Why is Brand Mapping Important?
Brand mapping is used to understand the positioning of a brand with respect to the attributes in any brand. In brand mapping, a large number of attributes are shown on the axis and a number of brands are rated on several of these attributes i.e areas of interest of customers.
Marketers have always had to juggle two seemingly contradictory goals: making their brands distinctive and making them central in their category. Central brands, such as Coca-Cola in soft drinks and McDonald’s in fast food, are those that are most representative of their type. They’re the first ones to come to mind, and they serve as reference points for comparison. These brands shape category dynamics, including consumer preferences, pricing, and the pace and direction of innovation. Distinctive brands, such as Tesla in cars and Dos Equis in beer, stand out from the crowd and avoid direct competition with widely popular central brands.
Centrality v/s Distinctiveness of the Brand
Striking the right balance between centrality and distinctiveness is critical, because a company’s choices influences not just how the brand will be perceived, but how much of it will be sold and at what price—and, ultimately, how profitable it will be. And yet, marketers have lacked the tools needed to get this balance right.

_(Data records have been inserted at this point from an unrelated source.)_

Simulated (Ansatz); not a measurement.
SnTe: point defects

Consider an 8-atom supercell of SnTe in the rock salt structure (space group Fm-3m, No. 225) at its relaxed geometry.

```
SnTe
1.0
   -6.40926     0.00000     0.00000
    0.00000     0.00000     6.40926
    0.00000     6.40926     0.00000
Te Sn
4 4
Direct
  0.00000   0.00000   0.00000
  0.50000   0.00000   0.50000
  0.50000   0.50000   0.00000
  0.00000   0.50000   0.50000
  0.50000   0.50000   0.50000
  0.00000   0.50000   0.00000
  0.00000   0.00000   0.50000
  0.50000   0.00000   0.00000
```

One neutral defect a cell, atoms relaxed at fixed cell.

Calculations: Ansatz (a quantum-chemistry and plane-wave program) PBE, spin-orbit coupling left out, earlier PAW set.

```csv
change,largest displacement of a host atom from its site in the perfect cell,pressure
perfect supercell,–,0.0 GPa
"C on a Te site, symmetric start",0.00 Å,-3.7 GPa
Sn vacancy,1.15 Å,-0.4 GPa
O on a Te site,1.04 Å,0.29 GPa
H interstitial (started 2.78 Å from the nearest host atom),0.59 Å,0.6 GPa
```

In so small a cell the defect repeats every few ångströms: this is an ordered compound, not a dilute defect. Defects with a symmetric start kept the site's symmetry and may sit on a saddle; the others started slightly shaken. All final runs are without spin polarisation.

Traditionally, companies have analyzed brand positioning and business performance separately. In order to locate the gaps in the market and gauge how people feel about their brands, marketers have used perceptual positioning maps, which typically represent consumers’ perceptions of brands or products on opposing dimensions, such as budget versus premium or spicy versus mild. To assess performance, they have used a different set of strategic tools that map or measure brands on yardsticks such as market share, growth rate, and profitability.
Brand Roadmap Plan Elements
Vision: What do you want your brand to be in the next 5-10 years? Vision gives everyone on the brand a clear direction, it should be measurable (quantitative) and motivating (qualitative). It should push you so much that it scares you a little, but excites you a lot.
Purpose: Why does your brand exist? Keep asking yourself why you do this, to find the personal motivation hidden in the brand. Articulating your purpose can be a very powerful way to connect with both employees and consumers, giving your brand a soul.
Values: core beliefs of the brand that shape the organization as to the standards, behaviors and expectations. The brand has to be able to stand up to and consistently deliver each value.
Goals: What do you need to achieve? Specific measures of brand health and wealth, related to consumer/customer behavioral changes, metrics of key programs, performance targets or milestones on the pathway to the vision. It’s the brand scoreboard.
Key Issues: What is getting the way from achieving your vision/goals? Deep analysis highlights what’s driving and holding the brand back, as well as future risks and untapped opportunities. Issues are asked as a question to provide the problem to which strategies become the solution.
Strategies: How can we get there? Strategies are the “How” you will win the market. Choices based on market opportunities, using consumers, competitors or situational. Strategies should have a pinpointed focus providing a breakthrough on the pathway to the brand vision.
Tactics: What do we need to do to execute the strategy? Framed completely by strategy, tactical choices deploy your limited resources against brand projects, the most efficient way to drive a high ROI.
The Brand Strategic Roadmap helps gain agreement, makes focused decisions and keeps everyone aligned.